Gypsy is set in depression-era America where Rose (Ria Jones) battles to get her daughters starring roles in vaudeville and variety.
Ria Jones superbly conveys her character's mixture of determination, desperation and razor-sharp wit. She is the Mother Superior of all stage mothers and the acts she concocts for Louise (Melissa James) and June (Melissa Lowe) are so bad that they are good - think
Britain's Got Talent with extra quirkiness.
Does she want to empower her daughters and see their true natures and talents blossom? Or is she channelling her thwarted ambitions through her children?
Like
Death of a Salesman and so many great American dramas,
Gypsy ('suggested by the memoirs of tease-striptease artist Gypsy Rose Lee') asks how much we sacrifice in pursuit of the Dream and what we do when those sacrifices don't reap the rewards we have chased.
In April 2019, the Royal Exchange staged
West Side Story (it returns in April 2020), with lyrics by Stephen Sondheim and music by Leonard Bernstein. The book was by Arthur Laurents and the original choreography by Jerome Robbins.
The same team created
Gypsy (first produced in 1959) but the music is by Jule Styne, rather than Bernstein. Styne's compositions don't hit the superlative heights of Bernstein's
West Side Story score. But, then again, the subject-matter demands a different kind of musical setting - with an emphasis on catchy tunes and Broadway showstoppers.
A lot of weight is placed on Sondheim's lyrics but what lyrics they are! If he uses a rhyming dictionary, it must be an extremely rare one ("
Momma, please take our advice/we aren't the Lunts/I'm not Fanny Brice").
The razzmatazz and set pieces mean that the performance clocks in at 3 hours and ten minutes (including an interval). This is, after all, a show about vaudeville's last hurrah.
The dancing by Louis Gaunt (as Tulsa) is, to quote a famously Strict judge,
fab-u-lous.
When Louise and Rose find themselves in the dressing room of a burlesque house, we are treated to the comically camp number
You Gotta Get a Gimmick (it would too outré even for
The Producers ). Electra (Kate O'Donnell) finds a use for an electric saw which I'm sure is not recommended in any DIY manual.

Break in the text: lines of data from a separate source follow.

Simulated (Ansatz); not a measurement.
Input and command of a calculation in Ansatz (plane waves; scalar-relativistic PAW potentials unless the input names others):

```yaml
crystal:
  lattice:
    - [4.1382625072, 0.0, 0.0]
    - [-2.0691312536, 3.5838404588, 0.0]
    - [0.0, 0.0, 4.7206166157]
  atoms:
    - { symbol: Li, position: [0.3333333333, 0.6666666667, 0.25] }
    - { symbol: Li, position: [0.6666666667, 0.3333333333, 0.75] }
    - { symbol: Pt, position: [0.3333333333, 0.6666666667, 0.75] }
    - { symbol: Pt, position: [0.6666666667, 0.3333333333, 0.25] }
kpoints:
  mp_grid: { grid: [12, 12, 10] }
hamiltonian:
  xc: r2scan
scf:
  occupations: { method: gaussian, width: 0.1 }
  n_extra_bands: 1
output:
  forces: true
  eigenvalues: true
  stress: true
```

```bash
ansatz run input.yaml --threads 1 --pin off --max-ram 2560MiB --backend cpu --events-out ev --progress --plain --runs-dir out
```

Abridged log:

If you don't like musicals you will probably find
Gypsy too long night at the theatre. But, if you do, it is great entertainment value, underpinned by serious issues and dilemmas. As a wise philosopher once said:
"If you've got it, flaunt it!" This show, directed by Jo Davies, lets its talents bloom like a summer bouquet, despite the December chill
"Sing out Louise!"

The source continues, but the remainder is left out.